Focus on the paragraph I placed in bold. The conservative position is questionable at best. The liberal position is simply not logical. Lack of competition is not the issue.
The performance of private insurance companies is based on a market that is flawed; especially all the elements of adverse selection (people in need of health care enrolling and healthy people not enrolling). A government-run option would not change that. If insurers are making little or no money at current premiums, a government plan would have the same costs and would have the same premiums or lose money. While the government could claim to be non-profit, that does not change the basic costs associated with the health care services incurred by the insured or the related administrative costs.
The only way a public option could have lower health care costs is by using some form of rationing care or by enrolling a greater portion of the healthy population.
WASHINGTON — The latest turmoil in health insurance marketplaces created by the Affordable Care Act has emboldened advocates on both sides of the political spectrum, providing ammunition to conservatives who want to shrink the federal role and liberals who want to expand it.
UnitedHealth Group rattled federal officials when it announced last week that it was losing money in the insurance exchanges, saw no reason to expect improvements in 2016 and might pull out in 2017. Those concerns followed the collapse of 12 of the 23 nonprofit insurance cooperatives created with federal loans under the health law.
In addition, insurance markets in many states are unstable. Premiums are volatile. Insurers say their new customers have been sicker than expected. And the law is as divisive as ever. In the latest poll by the Kaiser Family Foundation, people reporting unfavorable views of the law outnumbered those with favorable ones, 45 percent to 38 percent.

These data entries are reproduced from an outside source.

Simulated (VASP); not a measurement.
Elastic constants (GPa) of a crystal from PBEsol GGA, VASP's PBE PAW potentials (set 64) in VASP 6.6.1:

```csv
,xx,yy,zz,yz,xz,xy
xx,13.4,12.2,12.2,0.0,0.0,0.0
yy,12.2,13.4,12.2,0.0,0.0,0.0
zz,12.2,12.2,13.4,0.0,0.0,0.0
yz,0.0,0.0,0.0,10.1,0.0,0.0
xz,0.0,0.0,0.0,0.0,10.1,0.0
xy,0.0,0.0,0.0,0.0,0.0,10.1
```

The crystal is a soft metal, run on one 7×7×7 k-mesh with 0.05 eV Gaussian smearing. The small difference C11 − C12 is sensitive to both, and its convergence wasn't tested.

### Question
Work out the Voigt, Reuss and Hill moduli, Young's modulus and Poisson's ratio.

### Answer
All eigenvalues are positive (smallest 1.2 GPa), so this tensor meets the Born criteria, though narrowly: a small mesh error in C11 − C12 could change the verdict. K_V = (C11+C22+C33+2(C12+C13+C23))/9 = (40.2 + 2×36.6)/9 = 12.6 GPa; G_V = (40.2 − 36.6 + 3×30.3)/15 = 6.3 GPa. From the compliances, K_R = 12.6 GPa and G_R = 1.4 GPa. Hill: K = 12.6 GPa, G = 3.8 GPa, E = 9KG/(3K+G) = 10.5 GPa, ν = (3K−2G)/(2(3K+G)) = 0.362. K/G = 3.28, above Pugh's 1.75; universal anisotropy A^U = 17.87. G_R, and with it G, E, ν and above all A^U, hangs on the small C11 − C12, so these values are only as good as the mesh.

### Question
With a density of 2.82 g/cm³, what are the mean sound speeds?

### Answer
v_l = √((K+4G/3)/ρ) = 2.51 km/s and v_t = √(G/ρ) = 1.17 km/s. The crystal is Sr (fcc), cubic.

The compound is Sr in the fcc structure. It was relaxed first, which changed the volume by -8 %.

Conservatives take the trends as confirmation of their pessimistic forecasts, another reason to repeal as much of the Affordable Care Act as they can. Liberals, on the other hand, say the uneven performance of private insurers strengthens the case they made unsuccessfully in 2009-10 for a “public option” — a government-run health plan that would compete with private insurers.
Though it still represents just a small portion of the privately insured marketplace, Affordable Care Act exchange business was unprofitable for most health insurers in 2014 and will likely be in 2015, according to a new report from Standard & Poor’s.